MetroPCS Yet Again Beats the Telecom Giants
Rajesh is a member of The Motley Fool Blog Network -- entries represent the personal opinion of the blogger and are not formally edited.
The fifth largest US wireless operator, MetroPCS Communications (NYSE: TMUS), was the first carrier to launch the LTE network in the US in September 2010. And now, the telecom provider added yet another feather to its cap. It accomplished another high point by becoming the world’s first carrier to make available Voice over LTE (VoLTE) service in the US along with a handset which would support the technology. The company, which has around 9.3 million subscribers, plans to roll out the VoLTE service and also offer smartphones that would run on its latest platform in the near future.
Despite being a regional carrier, the company made an attempt to work in this area. Let’s check out how the first mover expects to take advantage of this piece of innovation.
How does this help the Carrier and its Users?
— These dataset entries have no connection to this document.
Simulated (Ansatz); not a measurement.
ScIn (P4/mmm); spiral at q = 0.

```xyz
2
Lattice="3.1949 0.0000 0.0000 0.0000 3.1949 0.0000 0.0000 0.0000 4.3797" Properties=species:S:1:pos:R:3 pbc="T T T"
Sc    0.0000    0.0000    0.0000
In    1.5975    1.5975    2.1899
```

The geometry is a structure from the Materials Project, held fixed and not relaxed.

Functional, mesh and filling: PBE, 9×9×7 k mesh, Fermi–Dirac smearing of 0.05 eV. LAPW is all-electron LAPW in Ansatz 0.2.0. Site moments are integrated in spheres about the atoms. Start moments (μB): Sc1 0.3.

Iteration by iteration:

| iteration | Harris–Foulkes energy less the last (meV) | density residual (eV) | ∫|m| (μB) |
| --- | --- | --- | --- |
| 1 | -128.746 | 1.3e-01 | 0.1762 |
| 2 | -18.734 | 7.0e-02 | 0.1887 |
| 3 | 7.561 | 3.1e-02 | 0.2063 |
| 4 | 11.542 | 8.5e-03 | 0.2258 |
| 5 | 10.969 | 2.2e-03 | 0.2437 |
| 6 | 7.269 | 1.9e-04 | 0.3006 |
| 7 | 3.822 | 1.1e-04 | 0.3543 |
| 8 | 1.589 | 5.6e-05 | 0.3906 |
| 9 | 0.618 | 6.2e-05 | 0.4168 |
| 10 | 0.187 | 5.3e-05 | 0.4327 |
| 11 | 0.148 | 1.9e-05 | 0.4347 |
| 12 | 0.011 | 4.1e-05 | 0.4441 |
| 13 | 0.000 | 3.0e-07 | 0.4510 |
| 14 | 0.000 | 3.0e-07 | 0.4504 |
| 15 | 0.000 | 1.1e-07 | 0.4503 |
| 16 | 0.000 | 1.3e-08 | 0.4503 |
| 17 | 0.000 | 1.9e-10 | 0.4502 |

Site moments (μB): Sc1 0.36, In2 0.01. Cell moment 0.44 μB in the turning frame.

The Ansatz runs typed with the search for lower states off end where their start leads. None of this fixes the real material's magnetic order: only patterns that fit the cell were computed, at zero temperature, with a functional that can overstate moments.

The company’s move towards deploying the 4G LTE and its present attempt to get into the VoLTE service will enable it to use the spectrum more efficiently and thus enhance its network capacity and reduce cost. Converting its customers to VoLTE services would help the company to free up some spectrum which is presently being consumed for providing voice and data services on its CDMA network. It also aims towards building the foundation for its forthcoming Rich Communications Services (RCS) that MetroPCS expects to start on late this year.
Now what exactly the VoLTE does
The Voice over LTE transmits voice calls over the LTE network by converting the voice into data. This helps the carriers to economically use the airwaves by using the more efficient LTE technology that gives much cleaner and clearer voice quality. So, the 3G spectrum that is being currently used can be relaxed for the deployment of the other network.
While this is the case with the regional prepaid carrier, what’s up with its fellow players?
The face-off between MetroPCS and fellow rivals
MetroPCS has come up with this advanced technique, while bigger carriers are yet to catch up. Verizon's (NYSE: VZ) and AT&T’s (NYSE: T) existing 4G LTE provides 4G speed only for data, but the voice services still runs on the its 3G network. This is where MetroPCS customers will have an advantage. Customers who own the LG Connect 4G offered by MetroPCS can take advantage of VoLTE and enjoy a better communication experience. This handset is very close to LG Viper 4G LTE that Sprint (NYSE: S) introduced in its last quarter.
Verizon tested voice calls over its LTE network in February last year and by the end of this year the top carrier plans to cover about 230 million Americans under its 4G network along with introducing its first VoIP-powered LTE phones. The wireless provider plans to target enterprise customers for its VoIP services. AT&T expects to have its VoLTE in place by 2013.
The third largest operator, Sprint, also proposes to consider moving to VoLTE next year. But of all the national carriers, Sprint would be the most desperate one to convert voice to IP network. This is so because the faster it processes to adopt the VoLTE, the sooner it will be able to reform the spectrum currently being used for the CDMA network. Sprint’s partner Clearwire (NASDAQ: CLWR) is scheduling the release of the VoLTE in the middle of next year when it plans to launch its TD-LTE network. Finally, T-Mobile’s VoLTE is not in the picture yet. The carrier is yet to launch the LTE and that is a year away.
This is exactly what impresses me about MetroPCS. The transition from a 3G to 4G network will assist the carrier to improve its network capacity. While other national carriers were in no rush to come up with the new VoLTE service, this carrier took the lead. Verizon and AT&T may be way ahead of MetroPCS in terms of the number of subscribers, yet they have a lot to learn from this not-so-big player. The regional carrier in true sense has turned out to be the LTE trendsetter.